A tender offer is a public bid by an acquirer directly to a company's shareholders to purchase some or all of their shares at a specified price — usually at a premium to the current market price — within a defined time period.

Tender offers bypass the target company's board of directors, going directly to shareholders with an invitation to 'tender' (sell) their shares. This makes tender offers a powerful — and sometimes controversial — takeover tool. A 'friendly' tender offer is typically made in coordination with the target's board, which recommends shareholders accept the offer. A 'hostile' tender offer is launched against the wishes of the board, which may respond with defensive measures such as a poison pill (shareholder rights plan), white knight search (seeking an alternative acquirer), or crown jewel defense (threatening to sell the most valuable assets).

The SEC extensively regulates tender offers under the Williams Act (1968 amendments to the Securities Exchange Act). Once a tender offer is launched, the acquirer must file a Schedule TO within ten business days, disclosing the offer price, conditions, funding sources, plans for the acquired company, and any agreements with target management. The target's board must respond within ten business days with its recommendation (Schedule 14D-9), advising shareholders whether to accept or reject the offer. The offer must remain open for at least 20 business days, giving shareholders adequate time to evaluate and decide.

The Regulation 14E provisions impose additional requirements: the acquirer cannot purchase shares until the offer expires, must promptly pay all tendered shares once conditions are met, and must extend the offer if they change the price or extend conditions. 'Best price' rules require the acquirer to pay all tendering shareholders the highest price paid to any shareholder during the offer period — preventing the acquirer from offering a higher price to large institutional holders to secure their cooperation while paying retail investors less.

One of the most famous hostile tender offers in U.S. history was Carl Icahn's 1985 bid for TWA, which he ultimately won but which many argue destroyed the airline over time. More recently, Elon Musk's acquisition of Twitter in 2022 was structured as a friendly tender offer at $54.20 per share ($44 billion total), though the transaction was marked by Musk's attempted withdrawal from the deal and subsequent legal battles before ultimately closing in October 2022.

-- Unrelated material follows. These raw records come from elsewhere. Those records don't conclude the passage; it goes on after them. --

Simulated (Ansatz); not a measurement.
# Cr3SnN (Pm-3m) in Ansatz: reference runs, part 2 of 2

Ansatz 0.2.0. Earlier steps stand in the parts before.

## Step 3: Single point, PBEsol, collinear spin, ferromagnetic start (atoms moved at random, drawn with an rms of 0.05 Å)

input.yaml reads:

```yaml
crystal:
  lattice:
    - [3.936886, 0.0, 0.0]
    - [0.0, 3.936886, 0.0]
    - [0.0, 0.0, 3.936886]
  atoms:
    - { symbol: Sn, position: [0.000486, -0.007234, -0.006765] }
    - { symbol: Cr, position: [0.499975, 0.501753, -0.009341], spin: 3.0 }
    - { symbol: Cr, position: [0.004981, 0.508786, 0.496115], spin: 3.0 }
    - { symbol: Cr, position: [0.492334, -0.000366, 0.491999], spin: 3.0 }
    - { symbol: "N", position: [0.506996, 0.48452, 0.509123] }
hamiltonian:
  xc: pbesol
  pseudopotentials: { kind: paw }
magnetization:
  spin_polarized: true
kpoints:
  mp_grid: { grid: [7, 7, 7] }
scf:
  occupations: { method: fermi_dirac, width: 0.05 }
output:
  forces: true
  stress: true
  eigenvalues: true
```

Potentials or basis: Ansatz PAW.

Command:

Tender offers are also used in leveraged buyouts (LBOs), where a private equity firm borrows most of the purchase price and tenders for all of the target's shares. Once the target is taken private, the heavy debt load is placed on the acquired company's balance sheet and serviced from its own cash flows. This structure — exemplified by Kohlberg Kravis Roberts' iconic 1989 takeover of RJR Nabisco — has defined leveraged finance for decades.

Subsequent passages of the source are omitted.